It’s only downside for me is that its perfection and cleverness hides a lot of potential.
Now this is a good, good record: Tom Hodge apparently does a lot of soundtrack work for TV and now he’s formed a band of sorts with electronic producer Franz Kirmann. The results, as found on this EP, are pretty brilliant in places. Opening track, Son Of Pi is by turns grandiose, restless and psychedelic; it could be classed as the soundtrack to some 60’s spy thriller, a mellifluous piece full of changing textures and rhythms. At times the changes in pace are so sharp you wonder whether something’s up with the recording. It’s fab.
There are three live tracks on this EP which reveal a much more scattered, stark approach, mostly piano-led but with plenty of sonic spanners thrown into the works. It can invigorate but it can at times annoy. I’d bet it would make much more sense live, seeing the pieces performed, though VI (Live) is a powerful recording: a great track in its own right.

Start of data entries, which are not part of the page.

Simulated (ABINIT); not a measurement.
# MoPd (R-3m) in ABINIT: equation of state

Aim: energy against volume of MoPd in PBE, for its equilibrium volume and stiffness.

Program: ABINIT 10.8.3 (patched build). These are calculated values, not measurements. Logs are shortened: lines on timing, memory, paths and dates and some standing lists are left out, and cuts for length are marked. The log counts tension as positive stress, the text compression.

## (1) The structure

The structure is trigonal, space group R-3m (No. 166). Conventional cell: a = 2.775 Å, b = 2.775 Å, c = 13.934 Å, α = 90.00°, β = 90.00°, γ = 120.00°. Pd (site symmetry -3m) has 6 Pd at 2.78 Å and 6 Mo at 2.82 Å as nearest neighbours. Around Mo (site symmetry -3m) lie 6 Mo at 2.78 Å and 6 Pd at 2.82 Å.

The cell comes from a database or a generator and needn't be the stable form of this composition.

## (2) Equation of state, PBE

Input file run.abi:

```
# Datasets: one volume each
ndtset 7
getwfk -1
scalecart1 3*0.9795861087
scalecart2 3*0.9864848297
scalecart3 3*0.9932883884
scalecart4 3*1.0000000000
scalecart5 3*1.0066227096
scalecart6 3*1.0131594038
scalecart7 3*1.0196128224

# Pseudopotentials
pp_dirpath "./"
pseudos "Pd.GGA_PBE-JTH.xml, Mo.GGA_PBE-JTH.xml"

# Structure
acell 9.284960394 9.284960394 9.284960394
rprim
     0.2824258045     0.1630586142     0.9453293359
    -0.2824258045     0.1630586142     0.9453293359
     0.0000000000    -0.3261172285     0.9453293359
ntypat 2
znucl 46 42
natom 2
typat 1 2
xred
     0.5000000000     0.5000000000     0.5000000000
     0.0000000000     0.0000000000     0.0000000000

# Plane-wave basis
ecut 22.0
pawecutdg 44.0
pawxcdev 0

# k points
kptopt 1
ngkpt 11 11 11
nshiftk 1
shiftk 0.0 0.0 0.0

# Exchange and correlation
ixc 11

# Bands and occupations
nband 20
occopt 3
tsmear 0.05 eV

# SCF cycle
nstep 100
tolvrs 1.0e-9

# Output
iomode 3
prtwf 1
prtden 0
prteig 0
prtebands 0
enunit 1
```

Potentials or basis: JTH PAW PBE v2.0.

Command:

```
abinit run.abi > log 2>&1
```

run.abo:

Best are the moments when the electronic blurps and wibbles achieve a sort of parity with the piano part, and the result being a sort of restrained white noise. IV and V pleasant enough work outs with enough melodic intent to keep you hooked. This is by nature fractured, crystalline music, happy to exist in aspic, or in a bubble of its own making. There’s an element of chamber music about it: despite the intrusion of beats and samples. It’s only downside for me is that its perfection and cleverness hides a lot of potential. I’d be interested to see how the ideas on Son Of Pi work out, very much “Lost Chord” era Moody Blues hanging out with Nils Frahm.